Swimming events have been contested since the first modern Olympic Games and at each Olympic Games since. Originally, only men competed in the events, but by 1912, women found their way into competition.
1896: Swimming is Contested at the First Modern Olympic Games
The 1896 Olympic Games featured four swimming events for men. Those events included the 100-meter freestyle, 500-meter freestyle, 1,200-meter freestyle and 100-meter freestyle for sailors. Alfréd Hajós of Hungary won both the 100 freestyle and the 1,200 freestyle, while Paul Neumann of Austria won the 500 freestyle. Ioannis Malokinis of Greece won the 100 freestyle for sailors.
At the 1900 Olympic Games, the 200-meter freestyle, 1,500-meter freestyle, and 4,000-meter freestyle were contested. In addition, an underwater swimming event was held, as was a 200-meter obstacle event and 200-meter team swimming event. The 200-meter backstroke also made its debut. In 1904, the first breaststroke event was contested at a distance of 440 yards.
1912 Olympic Games: Women's swimming is included
The event shuffle continued until the 1912 Olympic Games, when women's swimming was included in the event schedule. In 1912, women swam in the 100 freestyle and the 4x100-meter freestyle events. Fanny Durack of New Zealand won the 100 freestyle, while the team from Great Britain won the 4x100 freestyle.
1956: Butterfly events are first contested at the Olympic Games
As the popularity of swimming began to grow, more and more events were introduced to the Olympic program. In the 1940s, breaststroke swimmers discovered that they could swim the races more quickly with an over-the-water recovery during the arm stroke. This type of swimming was soon outlawed in breaststroke races, but it did give rise to the butterfly stroke.
At the 1956 Olympic Games, butterfly races were the only new events added to the Olympic program. On the men's side, the 200-meter butterfly was added, while the women competed in the 100-meter butterfly.

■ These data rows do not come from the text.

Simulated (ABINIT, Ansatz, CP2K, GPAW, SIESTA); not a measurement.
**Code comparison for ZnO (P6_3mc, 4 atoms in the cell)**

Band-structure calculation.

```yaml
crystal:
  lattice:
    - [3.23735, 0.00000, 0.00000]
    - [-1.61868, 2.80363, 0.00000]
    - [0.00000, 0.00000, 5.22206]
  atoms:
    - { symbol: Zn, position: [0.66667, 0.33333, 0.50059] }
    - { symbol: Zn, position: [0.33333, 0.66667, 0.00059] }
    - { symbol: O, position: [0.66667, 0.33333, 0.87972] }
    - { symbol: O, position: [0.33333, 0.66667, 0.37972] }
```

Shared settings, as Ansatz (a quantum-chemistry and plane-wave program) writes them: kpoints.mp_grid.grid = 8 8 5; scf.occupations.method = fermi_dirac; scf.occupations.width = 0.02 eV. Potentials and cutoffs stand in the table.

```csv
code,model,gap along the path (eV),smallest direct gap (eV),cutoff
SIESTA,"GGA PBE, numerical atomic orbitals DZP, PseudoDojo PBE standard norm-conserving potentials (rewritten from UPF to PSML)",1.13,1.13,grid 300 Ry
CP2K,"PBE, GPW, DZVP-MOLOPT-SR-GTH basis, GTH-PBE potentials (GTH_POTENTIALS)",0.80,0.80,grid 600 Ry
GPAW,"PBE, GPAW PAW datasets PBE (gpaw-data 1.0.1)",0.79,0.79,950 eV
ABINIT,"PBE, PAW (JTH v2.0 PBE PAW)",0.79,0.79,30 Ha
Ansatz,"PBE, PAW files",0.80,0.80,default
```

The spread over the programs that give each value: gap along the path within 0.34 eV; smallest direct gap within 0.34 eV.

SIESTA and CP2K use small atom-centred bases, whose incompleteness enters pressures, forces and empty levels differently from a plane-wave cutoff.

Swimming at the Olympic Games today
Additional swimming events have been added throughout the years, with the most recent addition coming at the 2008 Olympic Games. There, men's and women's 10-kilometer open water races were added.
In total, 34 events — 17 for men and 17 for women — were contested at the 2012 Olympic Games. More than 900 athletes competed, and each country was able to send two qualified athletes in each event, while only one relay team could represent each nation.